Guest at the ilb 2003
O. V. Vijayan was born in Palakkad in the southern Indian state of Kerala in 1930. His father was a senior police officer in the Malabar special forces and he grew up in several barracks. Because of his weak health, he did not start school until the age of 12. In 1954 Vijayan graduated with a degree in English and began teaching at various colleges in Kerala until 1958 he moved to Delhi. There he began to earn a living as a journalist and as a political cartoonist, publishing his cartoons on a freelance basis in numerous papers including »The Hindu« and »The Statesman«.
In 1969 O. V. Vijayan published his literary debut, »Khasakkinte Ithihasam« (»The Legends of Kasak«, 1994), which was written in Malayalam, the national language of Kerala. The touching portrayal of the village schoolteacher Ravi in the imaginary setting of Khasak was a significant departure from the realistic narrative style that characterizes his country’s writing. Critics were moved to pronounce the beginnings of a new era. Henceforth, the history of modern literature in Kerala was to be divided into the pre- and the post-Khasak eras. Vijayan has continued to write novels, novellas, short stories and political essays, among them the novel »Dharmapuranam« (1985; »The Saga of Dharmapuri«, 1988), which he translated into English himself, and »Gurusagaram« (1987; »The Infinity of Grace«, 1996), which has received many awards and which he helped to translate.

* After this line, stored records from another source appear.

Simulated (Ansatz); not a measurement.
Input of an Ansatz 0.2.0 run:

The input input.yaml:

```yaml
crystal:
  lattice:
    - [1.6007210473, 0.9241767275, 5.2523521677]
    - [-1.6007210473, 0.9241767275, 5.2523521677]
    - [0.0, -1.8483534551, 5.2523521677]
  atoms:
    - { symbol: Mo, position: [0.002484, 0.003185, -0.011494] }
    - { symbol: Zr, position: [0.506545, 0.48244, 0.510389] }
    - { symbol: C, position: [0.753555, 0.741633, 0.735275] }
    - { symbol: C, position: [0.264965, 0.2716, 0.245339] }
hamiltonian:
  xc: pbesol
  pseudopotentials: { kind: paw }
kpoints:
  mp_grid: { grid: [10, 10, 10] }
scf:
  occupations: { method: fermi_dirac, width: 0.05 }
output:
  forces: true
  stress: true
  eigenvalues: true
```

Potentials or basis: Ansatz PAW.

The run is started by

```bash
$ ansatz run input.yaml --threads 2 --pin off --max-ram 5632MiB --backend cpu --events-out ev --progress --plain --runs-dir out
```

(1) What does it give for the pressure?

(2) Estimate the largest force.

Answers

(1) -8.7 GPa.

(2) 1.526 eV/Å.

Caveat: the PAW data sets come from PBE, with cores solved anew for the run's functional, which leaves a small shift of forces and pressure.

With »The Saga of Dharmapuri«, Vijayan succesfully came to the attention of the English-language public and press. The novel, which focuses on the suffering of the people of Dharmapuri under their tyrannical president, recounts how Siddharta – not the historic Buddha, but a messianic figure – ends their suffering. Using crude language and black humour, Vijayan described the symbolic fight between the two antagonists. While some Indian critics reproached the novel for its »obscenity« and an »imperialist tendency«, others saw his style as a well-chosen vehicle for protest against the country’s political situation.
The cartonist Vijayan can also be heard in some of his novels. In his memoirs »A Cartoonist Remembers« (2002), he wrote: »An indescribable sadness permeates the reality that I am supposed to describe, but nonetheless the prevealing superstition about my profession requires that I make people laugh.« O. V. Vijayan died after long illness in 2005.